Sounds to me like the verdict is in. Why aren’t politicians listening? Why do some politicians get the privilege to continue to lie and have sick people arrested?

Is this why people are dying in wars? So politicians can openly lie, arrest the sick and get away with it?

Greg Williams
San Francisco

Justice’s moldy corpse

Re “Judge not, lest ye be judged” by R.V. Scheide (SN&R Race to the Bottom, May 22):

Once again, R.V. Scheide has expertly zipped opened Pandora’s box. Scheide shows the inside workings of a group of attorneys dedicated to propping up a rotten judge with all the grace of maggots feeding on a juicy corpse.

Judge McBrien must afford them a very handsome living through court appointments, nonstop litigation, referrals or some other sort of back-scratching largesse, or they wouldn’t crawl so far out on a legal limb to suggest that he, the subject of a recall, be proposed for Judge of the Year, or conspire to knowingly support him against a recall uprising of his subjects, er, fellow citizens.

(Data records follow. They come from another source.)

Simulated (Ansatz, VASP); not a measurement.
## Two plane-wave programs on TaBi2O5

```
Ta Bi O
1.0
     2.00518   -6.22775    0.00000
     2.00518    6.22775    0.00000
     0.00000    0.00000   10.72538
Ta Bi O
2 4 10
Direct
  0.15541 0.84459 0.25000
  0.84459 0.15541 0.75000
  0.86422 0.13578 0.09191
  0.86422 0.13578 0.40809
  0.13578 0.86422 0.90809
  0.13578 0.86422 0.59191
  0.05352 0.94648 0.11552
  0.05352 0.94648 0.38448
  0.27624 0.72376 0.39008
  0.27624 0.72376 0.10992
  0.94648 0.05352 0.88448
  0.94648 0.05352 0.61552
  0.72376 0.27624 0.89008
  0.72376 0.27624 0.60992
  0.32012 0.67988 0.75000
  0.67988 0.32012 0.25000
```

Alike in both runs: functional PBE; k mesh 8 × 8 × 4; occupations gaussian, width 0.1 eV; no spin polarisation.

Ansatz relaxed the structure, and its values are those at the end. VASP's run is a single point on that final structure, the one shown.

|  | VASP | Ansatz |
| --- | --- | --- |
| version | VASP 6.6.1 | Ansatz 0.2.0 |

The lawyers’ e-mails are certainly worth reading for deep insight into shallow minds.

Anne Hart
Sacramento

Bravo, McKinney!

Re “Cynthia McKinney goes green” by Seth Sandronsky (SN&R Frontlines, May 22):

Thank you for the article about Cynthia McKinney’s presidential campaign.

Her career is like an African-American version of an Ibsen play: The person who tells the truth and speaks against the madness is attacked by the powerful. Yet, as you point out, her positions are held by a majority of the people: Stop the U.S. wars in Iraq and Afghanistan; implement a free, single-payer health-care plan. These are positions the so-called mainstream candidates are afraid to express.

I appreciate the clarity and succinctness of the article.

John Hazard
Minneapolis

For this writer, it’s always about abortion

Re “The worst cuts are the deepest” by Estee Lee (SN&R Frontlines, May 22):

I have an easy and ethical solution to Estee Lee’s issue with the governor cutting music and arts programs from the state budget.

While women currently have the legal right to abortion, during this time of our state budget crisis, we simply can no longer afford to pay millions of dollars for this “elective procedure.”

Specifically, the state should eliminate the funding for abortion of special-needs children. Many unborn babies with Down syndrome and other conditions are killed by abortion. Here in California, we even pay for this elimination with our tax dollars. California taxpayers should not be required to participate in this cruelest form of discrimination against these children.

Dollars could also be redirected to schools by eliminating state funding for abortion unless comprehensive informed consent is required. The abortion industry should be required to show women their ultrasound results and provide women with accurate fetal development information. Paying for women to kill their own child is not a worthy public service.

And more dollars could be sent to schools by eliminating state funding for abortions on minors unless there is prior parental notification. As both parents and taxpayers, why should we pay for a surgical procedure on our daughters that we have not even been notified of? Why should we be forced to pay the abortion industry to end the life of our grandchild?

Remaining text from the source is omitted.